Thursday, June 11, 2020

My black father

I am a white girl, and so my dad,  and my whole family, but my father desguised himself as Baltazar, the Black King of Orient, every year on January 6th during the Epiphany festivity and visited many orphanages and distrubiuted presents to the kids in need. He painted his skin with black shoe ointment, so he turned black for real, and he, we couldn't be prouder. For instance, I always thought my father was black. It took me years to notice that he was not black, that he had the same skin color as me. I realized it when I asked my mother if they have met in Africa, my mother laughed and laughed, it was obvious my skin color was as white as his, but I never saw any barrier, for me it was perfectly cool that my dad was black and I was not. (I believed he was only enhancing his skin color). 

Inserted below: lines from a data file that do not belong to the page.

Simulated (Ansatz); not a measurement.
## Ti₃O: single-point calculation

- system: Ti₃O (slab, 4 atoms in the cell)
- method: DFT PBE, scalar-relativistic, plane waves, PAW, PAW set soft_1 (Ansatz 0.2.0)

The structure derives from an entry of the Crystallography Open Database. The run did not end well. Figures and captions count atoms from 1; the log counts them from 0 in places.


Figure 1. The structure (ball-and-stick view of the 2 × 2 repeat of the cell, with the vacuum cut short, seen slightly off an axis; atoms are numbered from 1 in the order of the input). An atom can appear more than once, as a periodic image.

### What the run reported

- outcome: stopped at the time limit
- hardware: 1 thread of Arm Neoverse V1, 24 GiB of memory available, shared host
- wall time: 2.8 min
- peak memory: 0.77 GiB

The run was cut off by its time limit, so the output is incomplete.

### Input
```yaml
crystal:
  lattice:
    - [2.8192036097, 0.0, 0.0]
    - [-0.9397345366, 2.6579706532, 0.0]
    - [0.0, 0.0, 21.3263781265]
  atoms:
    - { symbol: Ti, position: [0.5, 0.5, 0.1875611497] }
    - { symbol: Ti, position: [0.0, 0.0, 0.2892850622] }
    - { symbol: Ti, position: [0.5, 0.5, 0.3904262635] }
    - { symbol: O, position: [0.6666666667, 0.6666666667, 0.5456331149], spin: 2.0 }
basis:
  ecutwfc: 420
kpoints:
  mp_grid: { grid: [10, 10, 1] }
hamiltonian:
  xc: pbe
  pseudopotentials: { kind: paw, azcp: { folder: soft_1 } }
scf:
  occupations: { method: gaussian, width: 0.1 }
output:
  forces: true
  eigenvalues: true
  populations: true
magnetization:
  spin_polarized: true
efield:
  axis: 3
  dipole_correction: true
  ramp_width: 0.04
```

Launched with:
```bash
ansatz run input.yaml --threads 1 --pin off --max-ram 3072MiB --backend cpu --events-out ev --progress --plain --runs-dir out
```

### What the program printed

     That might be the reason why I had never understood racism. The skin color is as irrelevant as the bank account, the amount of properties, the country of origin or the car we drive. We are not defined by those things, these should not matter, as much as the human being that lays behind a pair of eyes. Fears, dreams, conquest, goals, battles, loses, caring, sharing, listening, commiting, learning, that is what defines us. We were born in the same world, we have been breathing the same air, we pee the same components, we share the same atoms. We all need sunblock. We feel hunger, and joy, and thirst, and pain. We feel. We all feel. We should be proud of each other, enjoy from our differences and learn from them, like cooking a white rice or a wild rice, cooking BBQ or Creole, singing BonJovi or Areta Franklin. We sing the same notes, even though a standing ovation will go on forever on my behalf for Leontine Price, Maya Angelou, Whitney Houston, Tina Turner, Ella Fitzgerald, Diana Ross, Jessye Norman, Barbara Hendricks and Louis Armstrong...We are the world, stop stereotiping!